RIYADH, Saudi Arabia — The second edition of the Financial Sector Conference (FSC 2023) has concluded in Riyadh, with a mood of optimism and energy to overcome market challenges to build a stronger, technology driven and sustainable economy of the future.
Over 3200 participants from 82 countries, and 180 media, assembled in the Saudi capital to discuss the way ahead for the global financial community under the conference theme of “Promising Financial Prospects.”
Representatives from some of the biggest global financial institutions joined Government Finance Ministers met to identify the most effective road map for future growth and prosperity for the sector – enabling greater use of technology; diversification; cross border cooperation and embracing the green economy.

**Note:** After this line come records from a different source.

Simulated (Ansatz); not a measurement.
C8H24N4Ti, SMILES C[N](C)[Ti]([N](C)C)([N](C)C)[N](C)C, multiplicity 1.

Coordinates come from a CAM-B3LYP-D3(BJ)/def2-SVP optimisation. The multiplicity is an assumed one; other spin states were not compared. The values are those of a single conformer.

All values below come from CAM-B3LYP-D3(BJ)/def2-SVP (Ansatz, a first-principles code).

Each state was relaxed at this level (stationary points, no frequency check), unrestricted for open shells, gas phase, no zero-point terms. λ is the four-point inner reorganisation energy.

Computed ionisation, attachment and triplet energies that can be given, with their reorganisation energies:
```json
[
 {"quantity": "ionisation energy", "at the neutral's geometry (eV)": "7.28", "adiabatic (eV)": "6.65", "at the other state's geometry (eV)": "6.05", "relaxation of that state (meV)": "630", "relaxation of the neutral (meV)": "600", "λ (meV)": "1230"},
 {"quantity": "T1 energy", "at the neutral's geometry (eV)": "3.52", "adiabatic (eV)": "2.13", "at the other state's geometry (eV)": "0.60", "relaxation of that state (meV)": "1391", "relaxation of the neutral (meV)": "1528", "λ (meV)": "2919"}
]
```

The conference also saw multiple MOUs and agreements signed to support real estate development; FinTech development and digital financing solutions worth billions of dollars and the National Bank of Iraq announced the start of operations in Saudi Arabia.
Concluding the conference, Saudi Central Bank Governor HE Ayman Mohammed Alsayari,
highlighted the Kingdom’s efforts to provide an attractive environment for FinTech companies in line with the goals of Vision 2030 goals, and the vital role they play to support the growth of the private sector, to diversify the economy, and to stimulate saving, financing and investment.
Debating the important role of Venture Capital, Courtney Powell, Chief Operating Officer and Managing Partner, 500 Global, said: “Since we made our first investment in the Middle East in 2012, we have seen incredible growth and we have 14 companies today valued at over $100 million. The willingness of the government to support entrepreneurs combined with the opening up of the Kingdom shows it has the potential of becoming a leading global hub for entrepreneurship.”
In discussion about the future of global money flows, HE Giancarlo Giorgetti, Italian Minister of Economy and Finance stated: “In the financial sector, fragmentation induced by geopolitical tension will have strong implications by affecting global and financial stability, the cross-border allocation of capital, international payment systems, and asset prices.”
Financing for the SME sector was a key debating point on the final day of the conference with the enormous growth of the sector both in the Middle East and internationally. Tala Al Jabri, Board Member, Middle East VC Association (MEVCA) identified a major financing gap for the sector. He said: “95% of enterprises in the region are SMEs and the loan profile that goes to them is only 7% – which is the lowest in the world, indicating a massive gap.”
The FinTech sector in Saudi Arabia meanwhile is flourishing as Ziad Alyousef, Deputy Governor for Development and Technology, Saudi Central Bank (SAMA) explained: “In 2018, there were less than 10 companies operating in the FinTech community. Now, there are over 155 companies operating in the space in Saudi Arabia and this has led to increased investments and job creation.”